In March 2014, we won a large-scale wellbeing and arts commission from Kent County Council’s Arts Development Team, Kent County Council Public Health and ROH Bridge, to deliver a flagship public health intervention for 100 vulnerable young people in Dartford. The project was designed to support the young people explore the Six Ways to Wellbeing, a NHS supported list of six behaviours which have been proven to improve mental health, emotional resilience and increase mental wellbeing.
As well as supporting the young people identify behaviours and activities that they wanted to adopt in their own lives, the programme also offered them the opportunity to create, rehearse and perform a whole new theatre production, The Night Writer, which they performed for friends and family at the Mick Jagger Centre in Dartford and the Rose Theatre at the Rose Bruford College in Sidcup. The final performance included physical theatre, large-scale puppetry, original live new music (composed and performed by the young people), and contemporary dance routines.
By completion of the project:
- 78% of the participating young people said they were more confident and had more friends as a result of the project.

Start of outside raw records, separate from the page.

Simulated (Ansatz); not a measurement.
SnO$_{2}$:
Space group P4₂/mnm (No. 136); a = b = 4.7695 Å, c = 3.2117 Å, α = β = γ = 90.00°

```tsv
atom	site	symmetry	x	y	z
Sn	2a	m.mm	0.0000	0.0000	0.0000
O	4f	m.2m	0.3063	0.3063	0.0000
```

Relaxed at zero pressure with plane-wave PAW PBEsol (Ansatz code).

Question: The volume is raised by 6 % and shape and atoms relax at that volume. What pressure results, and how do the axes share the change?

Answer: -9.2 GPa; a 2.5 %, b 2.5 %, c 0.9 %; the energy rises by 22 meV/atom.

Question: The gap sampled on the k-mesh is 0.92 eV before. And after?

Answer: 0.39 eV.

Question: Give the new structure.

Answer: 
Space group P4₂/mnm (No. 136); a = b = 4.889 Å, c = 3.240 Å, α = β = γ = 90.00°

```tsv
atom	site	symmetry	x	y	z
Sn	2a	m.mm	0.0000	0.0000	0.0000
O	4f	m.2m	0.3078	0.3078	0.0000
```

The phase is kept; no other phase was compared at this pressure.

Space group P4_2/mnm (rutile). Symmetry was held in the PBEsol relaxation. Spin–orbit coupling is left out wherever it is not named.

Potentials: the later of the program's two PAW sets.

- 86% of the participating young people said they had adopted at least 2 of the Six Ways to Wellbeing into their daily lives.
- 52 of the participating young people had achieved a Bronze Arts Award.
- Six months after completion of the project, 67%, of those who replied to a follow-up questionnaire said that they were still using the Six Ways to Wellbeing, and of those, 68% said they felt it had ‘improved or significantly improved’ their mental wellbeing over the six months since the project completed.